Paragraph 7 of the agreement provided as follows:
"That Joseph H. Chamberlin, Inc., is to transfer and convey unto Joseph H. Chamberlin the lot owned by the company on Haddon Avenue, Collingswood, N.J., and executed a deed therefor * * *."
In the stipulation of facts it is set forth that these premises were to be conveyed subject to taxes and assessments which, as of September 19th, 1933, amounted to $1,648.52. The title to such lot had never been in the name of the defendant, and the mortgage of $4,000 was payable $1,000 on April 1st, 1932, and the balance within two years thereafter, and no interest had been paid by the complainant on this mortgage.

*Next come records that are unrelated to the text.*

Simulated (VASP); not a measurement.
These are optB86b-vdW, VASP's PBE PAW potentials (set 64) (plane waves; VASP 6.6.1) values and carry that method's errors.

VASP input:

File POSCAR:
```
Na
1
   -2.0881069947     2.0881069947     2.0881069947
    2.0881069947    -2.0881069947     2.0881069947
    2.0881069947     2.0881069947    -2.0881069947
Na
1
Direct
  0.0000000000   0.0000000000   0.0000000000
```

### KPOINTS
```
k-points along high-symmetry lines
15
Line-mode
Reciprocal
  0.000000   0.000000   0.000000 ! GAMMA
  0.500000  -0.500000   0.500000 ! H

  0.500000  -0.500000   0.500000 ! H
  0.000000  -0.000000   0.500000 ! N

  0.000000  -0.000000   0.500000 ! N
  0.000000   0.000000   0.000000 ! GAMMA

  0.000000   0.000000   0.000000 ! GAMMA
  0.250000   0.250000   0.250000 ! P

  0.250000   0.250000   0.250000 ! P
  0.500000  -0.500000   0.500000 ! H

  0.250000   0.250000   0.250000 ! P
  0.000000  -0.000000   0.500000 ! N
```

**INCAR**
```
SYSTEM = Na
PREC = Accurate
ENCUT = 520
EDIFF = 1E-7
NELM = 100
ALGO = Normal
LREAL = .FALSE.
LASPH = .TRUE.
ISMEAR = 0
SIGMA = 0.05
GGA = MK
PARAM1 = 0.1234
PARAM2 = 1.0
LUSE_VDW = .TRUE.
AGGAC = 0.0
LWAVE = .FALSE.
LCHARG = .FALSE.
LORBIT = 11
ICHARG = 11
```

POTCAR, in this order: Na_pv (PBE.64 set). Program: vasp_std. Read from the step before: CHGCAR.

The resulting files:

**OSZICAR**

One of the questions to be determined is whether the agreement obligated the defendant to convey this lot free and clear of the mortgage encumbrances. The reference in the agreement to shares of capital stock of Pavonia Fire Insurance Company, held by the defendant at that time, was that the defendant would discharge and pay the loan for which said stock was pledged as security with the Memorial National Bank. It would seem to me, in view of the fact that Chamberlin had full knowledge of the affairs of these three corporations involved and of the manner in which the title to this lot was held, as well as the mortgage encumbrance thereon, that if it had been contemplated by the parties that the lot should be conveyed free and clear of the mortgage, the agreement would have so provided. All the parties in interest apparently proceeded upon the assumption that this mortgage was still to remain upon the lot because there were complete releases executed as provided in the agreement; the deed for this lot was accepted by the complainant Real Estate Finance Company, the nominee of Chamberlin, and placed on record without the cancellation or surrender of the mortgage held by the defendant. Under the terms of the agreement, all the papers were executed and deposited with an escrow agent, pending the final ratification of the agreement and the authorization of the execution of the various papers by the directors of the corporations involved. It seems to me that the parties, by executing and delivering the papers required, and completing all the matters required to be done under the agreement, placing such papers on record as required recording, executing general releases without reservation, are now estopped from setting up a claim that other things were to be done, particularly that this mortgage, being the only matter upon which there is any dispute, should now be surrendered and canceled. The deed contains no covenant against encumbrances, and this is not an action to bring about a reformation of either the agreement or the deed executed and delivered to Real Estate Finance Company. These complainants I think must therefore base any action which they have upon the deed itself. Smith v. Colonial Woodworking Co., Inc., 110 N.J. Eq. 418.
Joseph H. Chamberlin, a short time prior to the execution of the agreement, and when he was president of the defendant company, placed his name on an assignment of this mortgage to his daughter, Sara E. Chamberlin, in an effort apparently to further dispose of the assets of this defendant, but such assignment was never delivered and the mortgage remained as one of the assets of the defendant at the time of the agreement, of all of which Chamberlin had full knowledge. Defendant never held title to this lot and the acts of the parties I think show conclusively that there was no intention that there should be a merger of the mortgage.
The deed from Inter-State Cash Credit Association to Real Estate Finance Company, one of the complainants, was signed by Joseph H. Chamberlin as president of that corporation, and he must have been fully conversant with the fact that such deed did not bind either the grantor or the defendant to convey more than that which appears in the deed. No reference whatever was made in the deed to the mortgage in question and the complainant Real Estate Finance Company has no standing to require the cancellation and surrender of the mortgage in question because it is bound by the acts of the Chamberlins, parties to the agreement.
The complainants are not entitled to the relief which they seek in this cause for the reasons which I have given; the bill will be dismissed.